This morning, CNBC began reporting that Peloton has hired the McKinsey consulting group to “review its cost structure and potentially eliminate some jobs”
Update – Business Insider has provided some additional details as well, which we cover later on.
According to CNBC report, Peloton has been discussing the potential job cuts on recent calls with their management team. Additionally, the Peloton is examining around 15 of their 123 showrooms for potential closure.
From CNBC’s report:
The potential job cuts were discussed in a recent call with members of Peloton’s management team, according to a recording obtained by CNBC. The apparel division, which has seen particularly weak sales, is one area that could be targeted. The company doesn’t disclose revenue from its apparel business.
Peloton is also considering asking employees at its brick-and-mortar retail stores to take customer service calls during less busy times, according to the call. At one point, a Peloton executive on the call said that 15 stores are “on the cut line.” Peloton operated 123 showrooms as of June 30, in the U.S., Canada, the U.K. and Germany.

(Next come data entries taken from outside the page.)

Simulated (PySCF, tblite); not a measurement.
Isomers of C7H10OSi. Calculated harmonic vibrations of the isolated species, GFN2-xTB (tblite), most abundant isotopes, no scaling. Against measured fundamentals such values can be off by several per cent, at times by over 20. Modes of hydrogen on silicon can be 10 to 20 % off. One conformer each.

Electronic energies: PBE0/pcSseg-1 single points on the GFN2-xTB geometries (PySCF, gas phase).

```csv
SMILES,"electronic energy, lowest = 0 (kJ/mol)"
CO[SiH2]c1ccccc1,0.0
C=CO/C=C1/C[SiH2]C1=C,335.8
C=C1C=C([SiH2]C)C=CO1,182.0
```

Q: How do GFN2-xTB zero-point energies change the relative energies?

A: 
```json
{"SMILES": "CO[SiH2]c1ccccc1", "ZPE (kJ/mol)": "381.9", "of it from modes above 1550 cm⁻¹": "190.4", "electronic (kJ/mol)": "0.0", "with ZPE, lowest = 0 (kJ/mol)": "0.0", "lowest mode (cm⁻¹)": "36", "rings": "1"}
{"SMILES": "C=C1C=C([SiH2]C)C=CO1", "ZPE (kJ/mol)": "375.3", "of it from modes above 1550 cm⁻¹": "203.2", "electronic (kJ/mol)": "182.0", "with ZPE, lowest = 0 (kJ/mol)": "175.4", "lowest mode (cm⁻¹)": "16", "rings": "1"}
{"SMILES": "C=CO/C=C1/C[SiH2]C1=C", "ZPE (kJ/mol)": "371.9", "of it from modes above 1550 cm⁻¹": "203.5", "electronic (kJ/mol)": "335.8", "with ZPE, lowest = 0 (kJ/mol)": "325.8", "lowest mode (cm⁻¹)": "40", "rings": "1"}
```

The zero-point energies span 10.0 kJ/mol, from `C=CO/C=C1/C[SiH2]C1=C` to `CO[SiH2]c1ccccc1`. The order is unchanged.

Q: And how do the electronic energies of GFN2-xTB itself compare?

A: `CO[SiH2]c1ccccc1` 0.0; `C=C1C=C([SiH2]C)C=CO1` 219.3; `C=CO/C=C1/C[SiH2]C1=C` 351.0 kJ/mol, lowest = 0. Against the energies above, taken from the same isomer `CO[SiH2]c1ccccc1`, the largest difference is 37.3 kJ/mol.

Neither Peloton nor McKinsey replied to CNBCs request for comments on their report.
Since publishing, it appears Business Insider also acquired the same recording CNBC did – and are sharing some more details in a new report (which is behind a paywall).
The recording indicates Peloton has created a “Project Fuel” as the internal team looking into how to make the cuts. On the call, Business Insider reports the team discussed “plans to lay off 41% of the sales and marketing teams, with more minor cuts coming to the e-commerce and retail teams”. Some of the cuts might be made through cutting people who had low performance reviews recently, while others might be through removing redundancies. Another topic discussed was whether the team should make less custom merchandise, and go back to more co-branded partnerships with other companies.
All of this news comes just days after Peloton also announced they would be increasing the total effective cost of their Bike & Tread. In some countries, this will be done by beginning to charge for delivery & setup again after years of having it included in the price. In other markets, the total retail price is being raised.
We previously reported that Peloton had changed the pay & bonus structure of their showroom employees in an effort to cut costs. For some employees these changes had resulted in pay cuts of around 30-60%.
This cut came following Peloton’s Q1 2022 earnings call, where the company announced they were revising their forecasts for the year due to lower than expected demand – a move that sent the stock price down 30% overnight.
During that call, Peloton was already discussing the potential for optimizations & efficiencies – it would appear that bringing on a consulting group is the next phase of this process:
In response to our revised sales and margin outlook for fiscal 2022, we have identified material savings across our operating expenses. So, some of these actions may take a quarter or two to show improvement. Some of these identified areas of savings include making significant adjustments to our hiring plans across the company, optimizing marketing spend and limiting showroom development, identifying areas of efficiency, improvement in member support and streamlining our product development teams, while maintaining a focus on new products and expanding software features.